Economic liberalisation emerged when the union density in Australia declined and it was declared as a political ideology form. The new emergence also denoted New Right or neo-liberalism, favours both individualism and market. New Right policy was prescribed by the government of Australia in order to deregulate the controls upon pricing, finance and production as well as to corporatize and privatise the public services. Competitive health, welfare and education provisions were promoted by the governments and they even marketised varied forms of public services. The policies have been incorporated to provide market freedoms. New Right ideologies and policies are not in favour of collectivism upon which various unionism types are based.

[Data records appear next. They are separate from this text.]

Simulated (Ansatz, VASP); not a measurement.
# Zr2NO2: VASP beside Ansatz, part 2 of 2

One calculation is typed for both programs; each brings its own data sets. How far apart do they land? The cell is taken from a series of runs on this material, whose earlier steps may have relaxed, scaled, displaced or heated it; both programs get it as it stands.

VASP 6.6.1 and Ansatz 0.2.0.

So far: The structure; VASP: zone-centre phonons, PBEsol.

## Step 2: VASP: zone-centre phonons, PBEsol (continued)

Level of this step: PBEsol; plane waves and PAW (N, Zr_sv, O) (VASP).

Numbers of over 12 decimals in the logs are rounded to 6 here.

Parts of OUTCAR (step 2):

According to Argy (1998), New Right is strongly committed to responsibility, individualism and self-reliance as well as contempt of ideas like communal, collectivist and societal. On the other hand, Argy (1997) pertains that New Right is more of a social philosophy or based on ethics rather than economic doctrine. Supporting both market freedom and individualism, the philosophy behind the policy clearly states that political support or unions are not needed by the wage earning individuals. Bosanquet (1981) demonstrates that, at a much broader level, this policy promotes individualism benefits. Economic choices taken by individuals would be in the best interest of the society.
The free choice prevalence suggests that New Right is moving beyond the political economy and towards theory of Public Choice, according to which the makers of public policy like bureaucrats and politicians cannot be said to act towards interest of the public. Both such makers have high demands in lieu of the support they would provide (Bell, 1997). Castles (1993) portrays that the rise of New Right philosophy was due to factors such as higher taxation and expenditure, role of state in regulation and production as well as efficiency which was enhanced by the market forces. New Right mentioned those programmes and policies which were needed in Australia when the union density was declining. It was between 1976 & 1986 that Emy and Hughes (1991) noticed the operation of 17 New Right research institutions such as Crossroads Group in Sydney, Centre for Policy Studies at the Monash University, Australian Institute for Public Policy in Perth, Centre for Independent Studies in Sydney and the Institute of Public Affairs in Melbourne. Various major employer groups that were in support of this ideology involved National Farmers’ Federation, BCA and Australian Small Business Association. There were many reports issued by 1989 arguing that the government enterprises of Australia, federal and state, were not performing efficiently and that competition was required to improve their working.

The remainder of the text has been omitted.